IOWA CITY, Iowa – While watching ESPN last weekend, Steve Willis saw the nasty words flashed on the screen: Nine-game losing streak.
The Illinois safety couldn't believe it applied to his team.
"It hurt me," Willis said.
The pain got a bit worse for Willis and his teammates Saturday. No. 11-ranked Iowa pounded the Illini 38-10 at Kinnick Stadium, and the backward streak hit double figures.
The skid is the worst at Illinois since Jim Valek's 1968-69 teams dropped 11 in a row.
The first six losses of the current streak belong to the 1996 team and head coach Lou Tepper. At the end of a 2-9 quagmire, the Illini were outscored 206-95.

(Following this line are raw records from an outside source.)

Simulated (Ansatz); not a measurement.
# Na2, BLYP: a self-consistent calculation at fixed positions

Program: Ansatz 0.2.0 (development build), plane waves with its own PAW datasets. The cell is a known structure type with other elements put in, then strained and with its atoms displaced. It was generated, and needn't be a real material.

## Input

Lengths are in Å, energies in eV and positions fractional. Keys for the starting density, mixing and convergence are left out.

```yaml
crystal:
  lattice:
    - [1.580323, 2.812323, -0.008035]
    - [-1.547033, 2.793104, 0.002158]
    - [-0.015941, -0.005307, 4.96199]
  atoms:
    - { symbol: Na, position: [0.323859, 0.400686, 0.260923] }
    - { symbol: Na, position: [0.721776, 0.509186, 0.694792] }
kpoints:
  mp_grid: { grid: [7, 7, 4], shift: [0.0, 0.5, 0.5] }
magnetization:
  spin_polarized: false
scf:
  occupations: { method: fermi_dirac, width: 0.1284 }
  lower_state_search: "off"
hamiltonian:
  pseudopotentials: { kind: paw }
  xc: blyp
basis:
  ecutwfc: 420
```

The Illinois players are trying to distance themselves from last year's finish and look forward to better days.
"Of course, when you lose it's frustrating," offensive lineman Chris Brown said. "You've got to bear down all the more. Correct the mistakes. I'm aware that there is a streak going on. I wouldn't want to be part of that, but I am. I want to help start something here."
"We know what we've done, and people are aware of it," defensive end Fred Wakefield said. "We're thinking about this season. We're not thinking about last season."
"I've totally forgotten about it," linebacker Danny Clark said.
The four latest losses belong to first-year coach Ron Turner. This is not the way he expected to start his UI career.
"I didn't think we'd be 0-4," Turner said. "We've got a lot of work to do. We'll work our way through this thing and get it turned around."
Until Iowa, the games had been closer. Three losses by a combined 42 points.
But Saturday's game was different. Illinois hadn't seen a team as good as Iowa, which was coming off three blowout wins.
"That was a football team that played with a tremendous amount of confidence against a team that had some doubt and was hoping to do it," Turner said.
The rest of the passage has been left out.